For the first time, scientists can begin to connect the light signatures of asteroids in space to signatures of meteorites in the lab.

"This is like the first step toward a Rosetta Stone for classifying asteroids," said study co-author, cosmic mineralogist Michael Zolensky, at a press conference at NASA’s Johnson
Space Center Wednesday.

The team, led by Jenniskens, hopes the intermediate meteorites will reveal details about how planets formed in the early solar system.

"It gives a window on the past," Jenniskens told Wired.com. "You see a little piece of early history coming into focus."

The Sudan meteorites are from a rare class of asteroids known as ureilites, which contain a lot of carbon, much of it in the form of graphite, as well as diamonds produced by shock. The Sudan specimens show evidence of volcanic activity, which means they came from a parent body that was almost big enough to call a planet.

"It’s showing us that this asteroid had planet-like activity on it,"
said astronomer Lucy McFadden of the University of Maryland, who was not involved in the study. "We’re lucky that the Earth was in the right place and placed itself in front of this new meteorite."

But that planet shut down, lost its heat source and quit growing,
Zolensky said. This gives scientists a glimpse of a specific stage in the evolution of planets.

"What this does is give us first-hand knowledge of what happens when planetesimals form from one that fell apart and failed to become a planet," Mancinelli said. "It really tells you what happens when these rocks bang into each other and some actually stick to each other and form a planetesimal."
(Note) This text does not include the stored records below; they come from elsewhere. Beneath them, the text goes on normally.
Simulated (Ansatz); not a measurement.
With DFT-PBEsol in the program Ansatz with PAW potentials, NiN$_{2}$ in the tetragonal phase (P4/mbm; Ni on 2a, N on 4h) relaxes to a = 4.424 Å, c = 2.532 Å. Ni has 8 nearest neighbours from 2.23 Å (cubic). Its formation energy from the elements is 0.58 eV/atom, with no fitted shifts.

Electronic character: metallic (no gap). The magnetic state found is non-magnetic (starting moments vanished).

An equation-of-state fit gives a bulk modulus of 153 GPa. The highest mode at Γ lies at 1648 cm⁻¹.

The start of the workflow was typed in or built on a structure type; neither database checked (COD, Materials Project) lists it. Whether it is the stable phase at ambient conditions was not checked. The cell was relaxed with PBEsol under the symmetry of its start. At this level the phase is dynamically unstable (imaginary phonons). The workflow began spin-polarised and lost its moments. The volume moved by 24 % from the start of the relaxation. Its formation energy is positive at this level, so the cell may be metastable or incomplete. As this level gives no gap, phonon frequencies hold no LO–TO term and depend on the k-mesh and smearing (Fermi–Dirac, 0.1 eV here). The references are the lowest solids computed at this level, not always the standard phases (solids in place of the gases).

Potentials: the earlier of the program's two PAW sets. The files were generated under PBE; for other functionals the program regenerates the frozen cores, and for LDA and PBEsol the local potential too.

There’s nowhere else to find this sort of information, he said, because you need the planet forming process to stop before it becomes a full-fledged planet.

"This is highly unusual," Mancinelli said. "It is key to understanding the early solar system."

Space scientist Ted Bunch at Northern Arizona University studies these rare meteorites. "Of the tens of thousands of meteorites that have been found, there’s probably only 100 that are ureilites," he said.

Ureilites are interesting in that they have a very primitive composition, Bunch said. And the Sudan ureilite pieces are even more rare because they were picked up so soon after they fell. Meteorites that have been lying around on Earth for a long time can become contaminated.

"To see something which is pristine, the chance of contamination is pretty low," Bunch said. "Whatever you see in the stone is what came from outer space, with no contribution from Earth."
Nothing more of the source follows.